Taylor Swift became a household name in her teens, circa 2006. She was blonde and often heartbroken. She dripped tears on her guitar. She declared a love for Tim McGraw, a similarly sappy country singer. She peddled herself as a small-town girl who only wanted to figure out how to belong. And how, possibly, she might stop her lovers from leaving her. In the song "A Place in this World," which appeared on her debut album Taylor Swift, Swift declares herself "just a girl trying to find a place in this world."
"I'll be strong/I'll be wrong/Oh, but life goes on," she sang. She was independent, but she was meek. Taylor Swift wasn't going to cause a ruckus. She was a kind of schoolgirl role model: she would keep her head down, and she would maintain her composure. Her fans were primarily girls her own age and younger. She avoided sexy photoshoots, telling the Telegraph in 2011 that it wouldn't be "necessary," as she dressed modestly in her everyday life anyway.
Swift gave advice at her concerts, encouraging her younger, more vulnerable fan base to be confident in themselves. "When you start to compare yourself to other people, please change the channel in your mind to something else," she told the audience in Manchester, England in 2015.

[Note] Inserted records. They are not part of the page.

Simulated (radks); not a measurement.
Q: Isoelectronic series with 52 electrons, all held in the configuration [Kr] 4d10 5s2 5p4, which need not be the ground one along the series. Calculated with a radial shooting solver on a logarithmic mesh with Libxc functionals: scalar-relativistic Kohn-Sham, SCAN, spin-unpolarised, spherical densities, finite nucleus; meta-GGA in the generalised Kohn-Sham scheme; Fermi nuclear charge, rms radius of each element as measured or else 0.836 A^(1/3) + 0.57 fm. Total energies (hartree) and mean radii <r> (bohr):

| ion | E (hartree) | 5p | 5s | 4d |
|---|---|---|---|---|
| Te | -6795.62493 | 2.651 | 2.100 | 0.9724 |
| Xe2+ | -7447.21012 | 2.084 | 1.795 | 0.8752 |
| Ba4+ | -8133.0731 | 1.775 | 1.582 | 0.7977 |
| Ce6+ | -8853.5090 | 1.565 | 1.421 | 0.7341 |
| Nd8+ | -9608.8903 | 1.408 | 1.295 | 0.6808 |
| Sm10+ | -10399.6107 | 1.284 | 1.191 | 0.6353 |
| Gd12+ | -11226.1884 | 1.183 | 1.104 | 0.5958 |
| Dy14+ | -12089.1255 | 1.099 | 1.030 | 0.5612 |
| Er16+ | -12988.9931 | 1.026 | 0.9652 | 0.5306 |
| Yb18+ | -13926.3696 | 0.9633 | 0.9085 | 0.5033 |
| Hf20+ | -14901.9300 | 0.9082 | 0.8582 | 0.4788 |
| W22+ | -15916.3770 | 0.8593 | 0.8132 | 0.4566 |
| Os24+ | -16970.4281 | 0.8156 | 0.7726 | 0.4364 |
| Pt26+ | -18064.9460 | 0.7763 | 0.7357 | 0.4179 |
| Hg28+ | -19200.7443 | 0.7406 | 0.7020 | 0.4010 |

In general, people were evil ("People throw rocks at things that shine," she sings in "Mine."), but her fans good of heart, and all they had to do was stay the course. Her lyrics championed being "strong" ("A Place In This World") or promised an idyllic future in which criticism wouldn't matter ("Change"). Buzzfeed's Ellie Woodward pointed out in 2016 that Swift has spent much of her career playing the victim. Taylor Swift was a girl who, despite all the odds, managed to stay good in a world full of temptation. People could goad her, but she wouldn't bite that apple.
Enter: reputation. The new Taylor Swift is totally okay with causing a ruckus. In 2017, everything she does is designed to provoke. Her newest album, which dropped Friday, is an exploration of its title, and it is anything but meek, for better or for worse.
Swift sends this message as many other musicians have — through taboos like sex, alcohol, and even drugs, sort of. Remember when Miley sang about "molly" and we all clutched our pearls? Swift does her own version of this on reputation by acknowledging intoxicating things. The old Taylor didn't need drugs, it seemed. Instead, she found innocuous things inebriating and waxed poetic about it — she loved how her boyfriend walked with his hands in his pockets, and she found the simplest things like "slam of screen doors" titillating.
New Taylor imbibes, though. She drinks whiskey in "Gorgeous." She sips wine in the bathtub in "Dress." And she's not just sipping top-shelf liquor. She goes to a dive bar in "Delicate"! She drinks beer from a plastic cup (presumably a red Solo one) in "King of My Heart"! She's not only drinking, either. She's getting drunk. She's crossing the social boundary between "drinking" and "inebriated." When "Gorgeous" dropped, we noted that she'd never sung about alcohol before. Even in her song "22," which appeared on her Red album back in the days of New Taylor, there is nary a mention of wine, beer, or liquor.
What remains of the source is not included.